SUPERVISOR: Matthias NEUNER

PROJECT ASSIGNED TO: Luka MITROVIC

Structural thermosetting adhesives, such as rubber-toughened epoxy resins, are widely used in different engineering branches due to their high strength and stiffness, excellent adhesion to diverse substrates, and high chemical resistance. Compared to traditional fastening methods, adhesive bonding offers distinct benefits, such as a high strength-to-weight ratio, the ability to join dissimilar materials, and cost-efficiency, that align with the principles of lightweight design, sustainability, and energy efficiency.

To ensure long-term durability and safety of structural bonding applications, it is essential to properly dimension the adhesive joint for the intended service life and conditions. Numerical modeling enables prediction of the adhesive layer’s mechanical response under various loading conditions and design parameters, thereby supporting joint optimization and guiding the experimental studies to target only critical cases. The starting point for an accurate numerical prediction of joint behavior is a bulk material model that accurately describes the complex response of the adhesive.

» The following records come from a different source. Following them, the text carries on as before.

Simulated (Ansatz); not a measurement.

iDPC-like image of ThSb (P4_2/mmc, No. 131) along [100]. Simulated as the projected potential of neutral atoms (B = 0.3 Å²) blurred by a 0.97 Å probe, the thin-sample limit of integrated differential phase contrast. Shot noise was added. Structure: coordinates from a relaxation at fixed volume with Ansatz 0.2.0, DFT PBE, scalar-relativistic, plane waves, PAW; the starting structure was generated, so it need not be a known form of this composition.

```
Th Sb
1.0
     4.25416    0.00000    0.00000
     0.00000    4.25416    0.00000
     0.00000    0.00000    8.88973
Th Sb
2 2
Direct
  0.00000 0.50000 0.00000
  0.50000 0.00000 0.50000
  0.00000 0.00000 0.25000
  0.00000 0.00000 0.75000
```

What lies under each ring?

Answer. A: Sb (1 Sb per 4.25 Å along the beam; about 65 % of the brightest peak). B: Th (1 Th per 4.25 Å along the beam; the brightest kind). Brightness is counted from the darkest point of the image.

The goal of this dissertation is to develop a comprehensive finite-strain, time-dependent, thermo-mechanical bulk material model for rubber-toughened adhesives, which will be fully implemented in a finite element framework and validated at both material and structural levels.
By accurately accounting for stiffness and strength, large inelastic deformations due to excessive loads, damage initiation and propagation, as well as the time- and temperature-dependent effects of the material, this model will serve as a robust tool for simulating and optimizing joint design in practical engineering applications.